CHRISTMAS is a time of goodwill to all men and massive pay cheques for certain musicians, such as these.
The undisputed king of festive songs. The Slade frontman’s joyous klaxon-like scream that Christmas has arrived is probably only outdone by his raucous ‘ker-ching’ when the royalty statement lands on the doormat. It’s a gravy chain that’s sure to last forever, unless future generations find a reason to cancel him, which given that he’s a 70s celebrity isn’t exactly off the cards.
The tinkling intro and opening warble of All I Want for Christmas Is You have you trained to start salivating over mince pies like a dog with Pavlovian conditioning, if Pavlov had been a pioneer of Christmas schmaltz. Just like climate change, this exhausting song is a permanent, miserable part of everyone’s life. The only person benefiting from it is Mariah Carey, which is just as well because she hasn’t had a hit in a few decades.
One-time Wizzard frontman Roy Wood has surely been living off I Wish It Could Be Christmas Everyday since 1973. Especially since he topped up his coffers by churning out a new live version and a tedious cover featuring the Wombles. Imagine still getting paid a fortune for a piece of work you did 50 years ago. That’s the dream.

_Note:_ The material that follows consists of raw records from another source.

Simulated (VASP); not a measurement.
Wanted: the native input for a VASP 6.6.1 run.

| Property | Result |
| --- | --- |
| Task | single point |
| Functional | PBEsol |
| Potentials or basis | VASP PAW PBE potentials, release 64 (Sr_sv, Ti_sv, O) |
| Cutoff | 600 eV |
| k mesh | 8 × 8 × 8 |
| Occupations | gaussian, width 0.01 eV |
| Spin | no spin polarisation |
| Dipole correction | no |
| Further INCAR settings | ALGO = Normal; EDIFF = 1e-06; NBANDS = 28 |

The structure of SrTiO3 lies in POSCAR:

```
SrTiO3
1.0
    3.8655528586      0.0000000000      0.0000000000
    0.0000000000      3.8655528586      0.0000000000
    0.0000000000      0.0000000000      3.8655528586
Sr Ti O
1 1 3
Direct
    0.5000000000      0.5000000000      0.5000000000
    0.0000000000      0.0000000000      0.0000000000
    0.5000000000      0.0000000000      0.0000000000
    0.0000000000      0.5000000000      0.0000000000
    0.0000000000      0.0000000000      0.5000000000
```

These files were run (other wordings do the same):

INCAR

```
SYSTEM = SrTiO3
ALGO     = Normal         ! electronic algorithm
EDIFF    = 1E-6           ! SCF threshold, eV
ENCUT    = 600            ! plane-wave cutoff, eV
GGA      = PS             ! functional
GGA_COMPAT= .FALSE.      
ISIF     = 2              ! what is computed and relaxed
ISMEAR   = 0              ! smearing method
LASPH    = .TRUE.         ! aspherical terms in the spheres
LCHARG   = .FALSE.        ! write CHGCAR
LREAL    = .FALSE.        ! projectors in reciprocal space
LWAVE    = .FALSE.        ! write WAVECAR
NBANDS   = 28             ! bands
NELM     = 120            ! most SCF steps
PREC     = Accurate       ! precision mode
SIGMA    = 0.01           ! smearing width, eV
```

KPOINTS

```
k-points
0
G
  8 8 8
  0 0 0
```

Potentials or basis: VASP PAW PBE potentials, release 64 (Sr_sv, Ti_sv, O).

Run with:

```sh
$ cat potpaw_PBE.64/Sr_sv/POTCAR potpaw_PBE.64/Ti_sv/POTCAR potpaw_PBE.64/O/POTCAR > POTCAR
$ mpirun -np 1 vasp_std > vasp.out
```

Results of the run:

A relative newcomer to the scene, but your mum’s favourite wanking material has already got the Christmas song market in a headlock by releasing a full album stuffed with festive tunes. An easy money spinner for the Canadian crooner. He could get a soundalike to grind through the cover versions while watching his bank balance explode.
Not even the inclusion of a lyric that people pretend to be offended about can dent Fairytale of New York’s popularity. Arguably the best Christmas song of all time, this Irish folk-style pop ballad must make Shane MacGowan a multi-millionaire on an annual basis. Luckily we know he’ll spend it wisely. He’s probably on his Peloton right now.